On Friday, 26 July 2013 at 14:17:45 UTC, Chris wrote:
On Friday, 26 July 2013 at 14:05:12 UTC, H. S. Teoh wrote:
On Fri, Jul 26, 2013 at 03:18:03PM +0200, Chris wrote:
[...]
I have learned to be wary of comparisons like that. Any language that is sponsored or owned by a big company always "outperforms" other languages, and at the end of the day they only want to bind
you to their products, no matter how "open source" they are.

+1.

I'm skeptical of attempts to reduce everything down a single number or
three, that can serve as a basis for numerical (or hand-waving)
comparisons. As if programming languages were that simple that one could
place them neatly on what is effectively a scale of 1 to 10!


You can basically proof whatever you want. Most of the discussions I have had don't revolve around whether the language is good or not, it's about what people have heard/read, "Who uses it?", "I've heard ..." "Someone said ..." I once told a guy about D. He said "Ah, D, old-fashioned!" and he showed me a link that said "C# has a more
modern feature ... bla bla". How ... scientific!

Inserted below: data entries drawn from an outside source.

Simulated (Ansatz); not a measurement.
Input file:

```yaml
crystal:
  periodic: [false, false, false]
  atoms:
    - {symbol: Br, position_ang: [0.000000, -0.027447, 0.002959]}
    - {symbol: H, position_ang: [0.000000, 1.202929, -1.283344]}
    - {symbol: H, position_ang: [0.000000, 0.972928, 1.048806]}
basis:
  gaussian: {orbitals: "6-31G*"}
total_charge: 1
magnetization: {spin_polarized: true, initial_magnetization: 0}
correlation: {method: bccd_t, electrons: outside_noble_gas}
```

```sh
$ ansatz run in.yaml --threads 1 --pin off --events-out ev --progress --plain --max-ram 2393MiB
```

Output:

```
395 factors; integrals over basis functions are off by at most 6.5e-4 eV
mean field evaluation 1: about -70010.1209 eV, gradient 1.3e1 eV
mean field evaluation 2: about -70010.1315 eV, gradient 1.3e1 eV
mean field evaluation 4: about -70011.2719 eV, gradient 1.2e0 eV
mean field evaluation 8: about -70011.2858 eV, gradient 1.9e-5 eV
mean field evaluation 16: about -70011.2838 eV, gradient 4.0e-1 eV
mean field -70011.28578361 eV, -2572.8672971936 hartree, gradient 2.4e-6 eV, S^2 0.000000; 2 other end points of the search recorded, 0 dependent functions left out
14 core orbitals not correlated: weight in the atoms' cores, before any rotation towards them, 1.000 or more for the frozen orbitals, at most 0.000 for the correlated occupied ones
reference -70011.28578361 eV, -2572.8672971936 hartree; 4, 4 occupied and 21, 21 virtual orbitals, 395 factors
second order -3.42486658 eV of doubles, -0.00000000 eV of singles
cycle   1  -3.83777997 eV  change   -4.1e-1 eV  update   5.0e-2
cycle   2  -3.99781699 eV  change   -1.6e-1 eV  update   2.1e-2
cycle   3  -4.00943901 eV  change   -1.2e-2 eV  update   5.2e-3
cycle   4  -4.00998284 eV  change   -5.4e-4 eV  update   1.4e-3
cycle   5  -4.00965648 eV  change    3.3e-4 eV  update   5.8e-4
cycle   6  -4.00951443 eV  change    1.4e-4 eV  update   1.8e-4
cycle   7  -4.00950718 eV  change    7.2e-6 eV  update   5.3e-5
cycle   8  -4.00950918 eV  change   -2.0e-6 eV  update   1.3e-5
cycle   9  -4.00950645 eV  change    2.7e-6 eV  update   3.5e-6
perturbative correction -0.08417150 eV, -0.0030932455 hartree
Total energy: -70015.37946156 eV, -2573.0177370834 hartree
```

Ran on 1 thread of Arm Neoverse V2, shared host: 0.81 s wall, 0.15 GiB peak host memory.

I get that a lot from Java fanboys. They make bold-sounding statements like "Java is the future!", "Java is the best!", "D sucks, nobody uses it!", "Java will get you a job easily!". But I've yet to hear some factual evidence to back up these claims. Well, maybe except the last one -- it's true that given Java's popularity, it has a high chance of landing you a job. But the point is, just because it will land you a job doesn't necessarily make it a *good* language, it merely shows that it's
a *popular* one.  Popular doesn't imply good.


T

Yep. And I think that someone who knows D or any other language that is not mainstream is seriously into programming. If you know Java or Python, what does that mean? That you are a good programmer? If you know how to program, you can learn any language you want. The question is usually not "I wonder if I can write the program." the question is usally "I know what I have to do. But how do I do it in D, C, Java ...?" It's the how, not the if.

If I think about it, learning and knowing languages makes you a better programmer. If you know D, you become a better programmer in general. If you learn Objective-C or C or whatever, you become a better programmer. You learn new concepts and know what works and what doesn't, rather than sheepishly following rules as if they were universal laws. Ok, that's a bit off topic now.